Author: Ian Bitterlin, Portman Partners Associate
In Part III of this series, we considered the first step towards sustainability: reducing load. The conclusion we could draw from that was the demand for ever-more ICT services enveloped wealthier parts of the world will not happen without a rapid acceleration in climate change and a substantial shift in public opinion and behaviour. So, for sustainable data centres, we now need to concentrate on the data centre itself, and the second step towards sustainability is to improve the process.
In the first part of this series, I commented on data centres’ PUE and its stagnation over the past few years. However, this information is still valuable for keeping an eye on the energy expended and the infrastructure that keeps the ICT services up and running, often continuously. In my 33 years of experience in and around data centres, I have yet to find a developer or client who places low PUE as the top priority in design. First, as always, comes reliability/availability followed by affordability, scalability, and later, energy effectiveness. Clearly, no one wants to waste energy, but balancing low energy design with risk, real or perceived, to the ICT load or service, leads to a higher PUE. Good design can minimise the increase, but discussions with many contacts in the industry show that this view is widely held but is rarely expressed in public.

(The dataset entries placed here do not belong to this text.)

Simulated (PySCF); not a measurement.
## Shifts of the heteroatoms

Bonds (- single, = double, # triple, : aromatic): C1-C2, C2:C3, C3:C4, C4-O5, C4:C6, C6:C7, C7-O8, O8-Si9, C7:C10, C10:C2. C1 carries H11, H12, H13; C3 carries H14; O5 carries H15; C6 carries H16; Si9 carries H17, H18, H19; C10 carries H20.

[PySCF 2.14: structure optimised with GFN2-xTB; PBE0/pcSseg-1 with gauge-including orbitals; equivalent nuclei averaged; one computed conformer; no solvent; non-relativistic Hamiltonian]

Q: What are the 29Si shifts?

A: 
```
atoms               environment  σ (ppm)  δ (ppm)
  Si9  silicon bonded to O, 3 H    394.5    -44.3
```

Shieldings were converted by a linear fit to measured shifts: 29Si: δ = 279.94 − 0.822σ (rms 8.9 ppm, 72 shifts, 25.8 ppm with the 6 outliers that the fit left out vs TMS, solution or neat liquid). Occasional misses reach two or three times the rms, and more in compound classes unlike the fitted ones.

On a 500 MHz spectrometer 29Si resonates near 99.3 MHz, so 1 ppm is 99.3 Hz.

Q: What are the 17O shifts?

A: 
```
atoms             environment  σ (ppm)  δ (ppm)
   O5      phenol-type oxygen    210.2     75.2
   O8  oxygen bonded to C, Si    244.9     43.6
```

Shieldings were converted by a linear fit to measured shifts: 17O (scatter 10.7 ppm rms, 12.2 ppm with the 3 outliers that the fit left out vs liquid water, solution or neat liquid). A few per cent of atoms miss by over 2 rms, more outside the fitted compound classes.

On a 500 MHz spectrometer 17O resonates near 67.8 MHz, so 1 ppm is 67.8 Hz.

We can compare ourselves to low-energy energy housing. Once you have changed the energy behaviour of the occupants, for example, dressing for the weather, it then involves high insulation, energy recovery in ventilation, and a construction designed to minimise energy consumption in the location's climate: less glass, more sheep's wool.
In data centres this is not only PUE but, more importantly, choosing the right/best ICT hardware for your applications, virtualising it heavily, and making sure that the utilisation is as high as it can be. If your application involves low utilisation of the ICT hardware, then you should make sure that the ICT hardware has a low idle power. Not all servers are created equal and, while not so long-ago servers idled at over 75% of full-load power, the best-in-class of 2021 idles at only 13%. This is one of the (good) reasons you may consider putting your load onto a cloud platform – the utilisation is guaranteed to be high – but maybe data security and service reliability come into the choice considerations.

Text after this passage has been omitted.